Why has Goldman Sachs been telling clients to sell Apple?

Just came across a passage in Michael Lewis’ “The Big Short” that offers a clue.

Michael Eisman — the Steve Carell character in the movie — is explaining to an analyst from Bernstein why, in addition to betting against the doomed subprime mortgage market, he’d also shorted Merrill Lynch. Says Eisman:

We have a simple thesis. There is going to be a calamity, and whenever there is a calamity Merrill is there.

When it came time to bankrupt Orange County with bad advice, Merrill was there.

When the internet went bust, Merrill was there.

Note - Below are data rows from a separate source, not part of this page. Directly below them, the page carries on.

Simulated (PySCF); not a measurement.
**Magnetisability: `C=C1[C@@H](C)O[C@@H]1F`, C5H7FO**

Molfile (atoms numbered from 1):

Way back in the 1980s when the first bond trader was let off his leash and lost hundreds of millions of dollars, Merrill was there to take the hit.

That was Eisman’s logic: The logic of Wall Street’s pecking order.

Goldman Sachs was the big kid who ran the games in this neighborhood. Merrill Lynch was the little fat kid assigned the least pleasant roles, just happy to be a part of things.

The game, as Eisman saw it, was crack the whip. He assumed Merrill had taken its assigned place at the end of the chain.

My take: This was a few years ago, around 2007. The pecking order probably got shuffled after the 2008 financial crisis, but some things don’t change. And if the big kid who runs the games in the neighborhood has been telling everybody to sell a stock, I’m inclined to suspect — halfway through The Big Short — that he’s been snapping it up.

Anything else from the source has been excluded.